Western Digital and Kioxia are said to be busy continuing their merger negotiations. A ‘concrete deal structure’ is currently being formulated. The manufacturers have been working together as a joint venture for the production of nand memory for decades.
For now, both companies have not confirmed that such a deal is in the works, but two people involved say to Reuters that there are talks going on. Based on the current deal structure, one of the sources reports that the resulting company will be 43 percent owned by Kioxia after the merger, while 37 percent will be owned by Western Digital. The remaining 20 percent will go to the current shareholders of the two companies.
Rumors have been circulating for some time about a possible merger between Western Digital and Kioxia, formerly Toshiba Memory. Shortly after the initial reporting, however, it was suggested that negotiations were stalled, partly due to disagreements over the valuation of the respective companies. Negotiations reportedly resumed in early January.

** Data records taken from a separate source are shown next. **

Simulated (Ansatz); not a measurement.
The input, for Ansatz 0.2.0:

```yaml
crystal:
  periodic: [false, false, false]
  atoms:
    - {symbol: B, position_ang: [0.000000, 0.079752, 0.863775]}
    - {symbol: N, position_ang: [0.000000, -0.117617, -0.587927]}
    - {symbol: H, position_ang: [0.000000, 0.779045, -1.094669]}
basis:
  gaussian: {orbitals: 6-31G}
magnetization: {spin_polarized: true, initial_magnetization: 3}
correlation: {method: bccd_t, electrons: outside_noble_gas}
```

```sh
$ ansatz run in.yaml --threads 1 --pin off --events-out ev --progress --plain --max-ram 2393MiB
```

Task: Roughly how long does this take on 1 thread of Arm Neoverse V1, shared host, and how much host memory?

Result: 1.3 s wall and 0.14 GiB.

In any case, the two hardware manufacturers have a joint venture until at least 2029. Western Digital and Kioxia are the fourth and second largest nand memory manufacturers in the world, respectively, with an estimated market share of over 12.6 and 21.6 percent respectively, Statista said. With the current market division, a merger between the two companies would result in the largest flash producer in the world, with a few percent more market share than the current market leader, Samsung.